Preparing before Class:
Team folders are very helpful for organizing application activity materials. You can pre-load the folders with the application activities worksheets, reporting cards and any other required materials.
Introducing the Task
The session typically begins with the distribution of the worksheets and problems. It is important to set the students properly to task by reminding them of the applicable knowledge they bring to the problem and the length of time they will be given to discuss it within their team before reporting their decisions. If there are any written artifacts that need to be generated then students should be reminded of this.
Once properly tasked the students are given time to discuss the questions and arrive at a team decision.
As a faculty member you should circulate around the room to listen to the conversations. Two important things can be accomplished with this listening: 1) you send the message that what the students are saying is important enough that the instructor will listen, and 2) if mis-conceptions or mis-understanding are preventing student progressing then you can intervene and provide some expert clarification or guidined questioning either at the team level or whole class level. The important part is to encourage student to student discussion.
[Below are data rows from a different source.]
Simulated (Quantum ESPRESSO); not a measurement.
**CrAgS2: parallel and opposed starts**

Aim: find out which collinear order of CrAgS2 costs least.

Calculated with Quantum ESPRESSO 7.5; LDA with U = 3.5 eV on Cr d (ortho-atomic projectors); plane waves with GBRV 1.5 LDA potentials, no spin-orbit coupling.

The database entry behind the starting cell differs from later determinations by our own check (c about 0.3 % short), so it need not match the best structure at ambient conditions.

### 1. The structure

When you sense that discussion is nearing completion, it is good to check in with the teams and announce that either more time will be allotted for discussions or teams should get ready for report. Asking teams to get ready for report often dramatically increases the amount of student energy in the classroom.
Once the teams are ready, you ask them to hold up their team voting card that indicate their teams answer to a particular question. The interesting thing here is that both you and the students get to see student thinking and contrasts in student thinking. These contrasts provide rich starting points for student discussions.
At Wright State, they use flags that allow teams to indicate when they have completed their worksheet and are ready to report. The flag stands also allow the Voting cards to be attached so they are visible for the duration of the discussion.
The discussion between teams allows students to challenge each other’s decisions, defend their own thinking and thoughtfully examine other teams’ as well as their own decision making process. The discussion often focuses on the thinking behind the decisions, rather than the correctness of a given choice.
The instructor needs to facilitates this discussion to makes sure all voices are heard and the decisions are well examined. When you create a good activity that divides the class the hardest part, for many instructors, is to get out of the way and let the students discuss it. It is important to move around the room and get the discussion to be between students and not student to instructor.
It can be important for the instructor to properly close an activity. Reminding students of the salient points, general rules that may have emerged, point of view that were not considered and any questions that might still be outstanding is important for reinforcing what has been learned. When a rich discussion is not reflected on and properly closed some of the long term value may be lost for the students.
Many schools use team worksheets that allow teams to work through a series of problems and record their decisions and most important supporting rationales before sequentially reporting and discussing. These worksheets are typically collected at the end of the activities. They may or may not be marked.